I suspect that our belief in the perfection of CD audio is entirely the fruits of the efforts of 80s marketing firms tasked with selling CD players.
There is a general perception that digital audio sampled at 44.1kHz @16 bits per sample is as good as is necessary to replicate any piece of audio happening in nature. The reasoning follows along the lines that human pitch perception limits at something like 22kHz and, given niquist theorem, we need 2 samples for every cycle to faithfully represent a waveform, so that gives is a standard of around 44kHz. This seams reasonable so long as the assumptions are valid.
The basic assumption that human pitch perception limits at something like 22kHz is, perhaps, fine. Mine limits well below that in normal circumstances. I can’t say for certain its a good or bad assumption, but human hearing is far too complex to apply such simple limitations.
If you look at how our brains localise sounds, that is, discern the direction of the source, you’ll find a possible flaw in CD audio.
Like many of the features of the brain, there are lots of strategies employed simultaneously, sometimes even redundantly, to solve any particular task. To locate the direction of a sound source there are a couple of mechanisms. They work with varying degrees of precision and reliability in different circumstances. One mechanism works by Inter-aural Delay.

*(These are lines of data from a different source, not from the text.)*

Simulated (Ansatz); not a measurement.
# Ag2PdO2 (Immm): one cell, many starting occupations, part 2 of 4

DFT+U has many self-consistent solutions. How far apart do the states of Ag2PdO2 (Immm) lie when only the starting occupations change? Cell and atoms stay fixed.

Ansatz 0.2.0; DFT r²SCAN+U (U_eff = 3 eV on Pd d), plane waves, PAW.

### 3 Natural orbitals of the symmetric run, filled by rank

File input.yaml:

A sound is a perception, but the physical thing being detected is a pressure wave. That pressure wave arrives at each ear, but often will arrive at different times. If the sound source is directly in front or behind of you the pressure wave will hit each ear simultaneously, so the inter-aural delay is 0. If the sound source is in any other direction there will be a none-zero inter-aural delay. If there was a way to measure this delay it could be used to determine the direction of the sound source .
Things get a bit complicated here, bit the idea as I’ve described it is pretty complete. Neurons are surprisingly slow. One of them firing takes a pretty long time, so measuring tiny time differences isn’t straight forward. How this is done like this:
Our brains have a type of neuron that takes two signal spikes. If the spikes happen at the same time, the neuron fires. So its like a ‘simultaneous spikes detector’. Imagine the two inputs were ears, left and right, and let’s say there was an inter-aural delay of 1 second on the left ear (so the sound reached the right ear 1 second ahead of the left). The neuron would obviously not fire. But then imagine that there was some way of adding an artificial delay of 1 second into the right input. You would essentially have a ‘1 second inter-aural delay on the left detector’.
If sound events were turned into spikes that were fed into this circuit, the circuit would light up when you have an inter-aural delay of 1 second on the left.
Since the above circuit can only detect 1 inter-aural delay the brain needs a few of them. Actually we have roughly 1 per degree. This is where the shortcomings of CD might start to show. The largest IAD is when a sound is directly the left (or right) and the shortest is zero corresponding to directly ahead (or behind). The angle between forward and right is 90 degrees, and we have 1 of those circuits for each degree, so that means we can detect IADs (in 800Hz sound events) of 6.94µs (525/90). CD audio samples are spaced at one every 22.68µs. My numbers could well be off. IAD varies a lot for lots of reasons. This page says that the minimum detectible IAD is 10µs, which is still much smaller than 1 CD audio sample.
 At least to an extent. It wouldn’t be able to tell you the difference between a sound coming form ahead versus from behind. This is where one of the other strategies comes in handy. I think the shape of our ears, for example, distorts sounds differently if the come from the front than from the back. Our brains can detect that distortion.